GSoC, Week 1 Progress: Tech Stack Selection and Software Architecture Diagram.

GSoC, Week 1 Progress: Tech Stack Selection and Software Architecture Diagram.

Before we dive into project details, it's important to know the background and the reasons for this project. In the next two sections, we will explore in simpler terms what this project is all about and why it needs to exist, providing insights into its purpose and significance.

What Is This Project and What Are Its Features❓

👀 Project Overview:

Our goal is to create an open-source project for locating Swagger and OpenAPI definitions on the web and other lesser-known sources called OpenAPI Web Search. In this project, we will be crawling web pages to search for API definitions, validating them, and consuming them to build an indexed search system. In more laymen's terms, The goal is fairly straightforward: I need to develop a solution that crawls for Swagger and OpenAPI definitions on the open web, common crawl, and other lesser-known sources.

The TLDR; is the solution that should function like a search engine for OpenAPI and Swagger definitions.

✨ Features:

  • Crawling a Large Number of Datasets

  • Storing the Datasets for Further Research

  • Validating the Resources

  • Providing the Search Interface

  • Providing the Filter Interface

  • Providing the functionality of Downloading API Resources

Let's start with, Why This Project Needs to Exist? 🤔

In the development domain, there is a common problem that our project aims to solve is the lack of discoverability of validated APIs faced by developers: the difficulty in finding and accessing the validated APIs, especially those from lesser-known sources on the web. These APIs are often not well-known or properly documented, making it challenging for developers to fully utilize the available resources and functionalities.

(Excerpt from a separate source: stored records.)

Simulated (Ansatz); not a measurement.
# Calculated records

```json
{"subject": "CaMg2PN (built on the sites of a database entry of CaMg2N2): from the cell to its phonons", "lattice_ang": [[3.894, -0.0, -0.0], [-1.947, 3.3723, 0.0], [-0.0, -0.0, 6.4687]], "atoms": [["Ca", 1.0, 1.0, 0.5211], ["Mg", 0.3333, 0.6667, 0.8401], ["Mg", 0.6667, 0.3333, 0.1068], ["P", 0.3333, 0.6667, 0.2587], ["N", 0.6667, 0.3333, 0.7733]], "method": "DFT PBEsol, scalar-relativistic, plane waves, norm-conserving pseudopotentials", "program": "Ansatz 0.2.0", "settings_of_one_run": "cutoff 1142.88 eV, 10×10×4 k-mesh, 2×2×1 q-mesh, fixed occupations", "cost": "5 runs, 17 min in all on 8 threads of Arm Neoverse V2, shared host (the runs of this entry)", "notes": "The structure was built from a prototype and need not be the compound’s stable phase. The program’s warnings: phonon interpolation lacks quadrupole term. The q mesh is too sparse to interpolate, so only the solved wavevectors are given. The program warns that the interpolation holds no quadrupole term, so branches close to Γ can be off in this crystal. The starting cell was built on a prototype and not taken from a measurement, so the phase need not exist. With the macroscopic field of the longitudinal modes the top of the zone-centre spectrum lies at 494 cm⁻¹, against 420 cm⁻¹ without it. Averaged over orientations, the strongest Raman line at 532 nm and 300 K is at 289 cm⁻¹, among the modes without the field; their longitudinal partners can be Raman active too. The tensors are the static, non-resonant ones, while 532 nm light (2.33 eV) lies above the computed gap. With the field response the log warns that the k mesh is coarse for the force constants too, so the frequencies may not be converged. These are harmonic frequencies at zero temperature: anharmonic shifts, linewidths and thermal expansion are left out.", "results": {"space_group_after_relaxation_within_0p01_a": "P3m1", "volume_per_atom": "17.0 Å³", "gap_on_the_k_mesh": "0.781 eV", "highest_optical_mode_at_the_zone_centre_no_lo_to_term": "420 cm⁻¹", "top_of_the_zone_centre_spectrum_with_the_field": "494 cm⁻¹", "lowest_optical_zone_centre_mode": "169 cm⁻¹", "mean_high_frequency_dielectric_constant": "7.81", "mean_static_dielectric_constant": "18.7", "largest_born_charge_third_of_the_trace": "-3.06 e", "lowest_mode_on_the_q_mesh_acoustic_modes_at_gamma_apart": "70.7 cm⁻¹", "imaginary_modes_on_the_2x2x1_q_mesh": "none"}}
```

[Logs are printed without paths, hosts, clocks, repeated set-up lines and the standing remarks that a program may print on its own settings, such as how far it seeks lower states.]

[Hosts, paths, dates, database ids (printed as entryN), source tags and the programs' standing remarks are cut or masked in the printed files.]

To address this problem, our project offers developers a simple and hassle-free way to locate these hidden gems of APIs. We want to give developers access to a wide range of APIs that they might have otherwise missed out on. By making the API discovery process easier, we eliminate the need for developers to spend excessive time and effort searching for valuable APIs.

Solving the API discoverability issue brings significant benefits to developers. It saves them valuable time and effort, allowing them to focus on their core development tasks. With our project, developers can explore and utilize various APIs more easily, boosting their productivity and enabling them to create innovative applications more efficiently. In essence, our project empowers developers to bring their ideas to life by providing a streamlined approach to discovering and leveraging the validated APIs, opening up new possibilities for their projects.

The TLDR; Our end goal is to give developers a quick and easy way to locate APIs from lesser-known sources across the web.

Introduction🔥

On June 1st, Google Summer of Code (GSoC) officially started its coding phase, and I've already started working on it. First of all, I feel extremely fortunate to have been able to dive into open-source programming and make valuable contributions to a meaningful project thanks to the Google Summer of Code (GSoC) program and my organization, Postman. As my GSoC project begins to develop. I have come to an important stage where I need to establish a strong foundation organization program for my project. In this blog post, I'll discuss my experiences and learnings as I conclude my project's tech stack and draw up a detailed software architecture diagram.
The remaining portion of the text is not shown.